It didn’t take long to realize that the College Admissions Cycle of 2018 was an utter failure. No sooner was the last article published on Waitlists That Run to The Moon and Back, but Bloomberg thought they’d try and cheer everyone up by telling us that the birthrate in the US is declining at an alarming rate. Their conclusion? Fewer teens means fewer students applying to college— all colleges– making the process that much less stressful for everyone.
It may have been another long admissions season, but it didn’t take the Twitterverse long at all to respond with a collective, “What?” Several respondents pointed out that a vast majority of colleges have had empty seats on the first day of fall classes for years—according to James Murphy of Princeton Review, that number is about 78% of all colleges.
The next round of rebuttal came in the form of witty repartee, including remarks like “Well, Harvard should just become an open admissions institution,” and, “What will those poor admissions officers at Penn do with all their free time?” Bloomberg may be able to count babies, but their abacus counting the ever-rising number of Ivy League applications is apparently in the shop.

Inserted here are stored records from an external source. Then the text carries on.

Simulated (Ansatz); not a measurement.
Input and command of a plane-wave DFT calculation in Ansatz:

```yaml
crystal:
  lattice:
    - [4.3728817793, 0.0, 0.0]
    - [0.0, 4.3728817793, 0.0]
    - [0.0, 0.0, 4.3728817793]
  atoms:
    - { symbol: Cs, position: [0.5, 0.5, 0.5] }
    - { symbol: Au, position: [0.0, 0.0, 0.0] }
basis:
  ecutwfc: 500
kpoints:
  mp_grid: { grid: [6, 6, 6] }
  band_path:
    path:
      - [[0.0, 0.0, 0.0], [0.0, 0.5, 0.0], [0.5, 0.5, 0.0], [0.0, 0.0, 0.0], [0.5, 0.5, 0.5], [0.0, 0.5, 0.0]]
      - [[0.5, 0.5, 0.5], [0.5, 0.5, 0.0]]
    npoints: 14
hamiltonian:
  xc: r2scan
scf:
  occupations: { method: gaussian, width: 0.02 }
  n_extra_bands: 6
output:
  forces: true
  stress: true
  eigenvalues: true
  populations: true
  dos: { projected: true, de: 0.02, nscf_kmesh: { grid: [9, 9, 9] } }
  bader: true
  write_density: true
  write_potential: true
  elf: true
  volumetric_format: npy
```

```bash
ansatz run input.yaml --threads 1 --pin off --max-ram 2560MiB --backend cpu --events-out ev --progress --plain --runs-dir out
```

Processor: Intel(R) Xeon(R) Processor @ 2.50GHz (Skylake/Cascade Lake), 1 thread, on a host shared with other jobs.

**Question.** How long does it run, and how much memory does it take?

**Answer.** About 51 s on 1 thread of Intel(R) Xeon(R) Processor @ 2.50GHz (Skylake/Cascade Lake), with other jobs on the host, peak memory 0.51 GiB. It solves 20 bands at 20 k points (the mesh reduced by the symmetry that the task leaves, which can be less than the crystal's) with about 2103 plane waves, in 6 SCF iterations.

The Bloomberg piece may have come as comic relief to admissions officers who had a busy April, but it also points to a reality that has long plagued the college application process. Using national newspaper coverage of college admissions as their North Star, nearly a full generation of college applicants have had to deal with the “high stress of applying to college.” What was once viewed as a fairly simple process that took less than an hour is now viewed as a gut-wrenching, life-altering experience that makes waterboarding seem like a date with your rubber ducky. The hyperbole about the stress of applying to college is so bad, I have actually had to guide students through stress management strategies because they finished applying to college and never once felt worried about it. It was the lack of stress that was stressing them out.
The attention-grabbing headlines equating the odds of admission to college with getting hit by lightning overlook the realities school counselors know. A vast number of students will apply to four colleges or fewer, all of them within 150 miles of home. Most of those colleges will admit 75% or more of their applicants, and—to Mr. Murphy’s point—most will still have seats open in classes on the first day of the fall term. For these students, the greatest stress is how they will pay for this opportunity, but that has nothing to do with birthrate, and much to do with the times we live in.
None of that will make the front page of a single national newspaper, since it isn’t exciting or controversial. Neither will the damage that’s done by the national media’s obsession with a handful of colleges with single digit admit rates. There’s a little bit of stress involved in any college application, just like there’s a little stress involved in driving a car on the freeway; it helps you pay attention. Suggesting that a life-altering amount of stress is involved in applying to college if you’re doing it right places a burden on our children, and keeps first generation students from applying in the first place. They deserve a better, and more accurate, picture of the process.
Each year, I somehow hope this will be the time Southwest Michigan College’s need for more students will find its way to my newsfeed, and change the way America sees college. Perhaps an admissions officer from Brown will write an op-ed about this in the coming years, making it interesting enough to make coast-to-coast headlines.
After all, they’re going to have all that free time on their hands.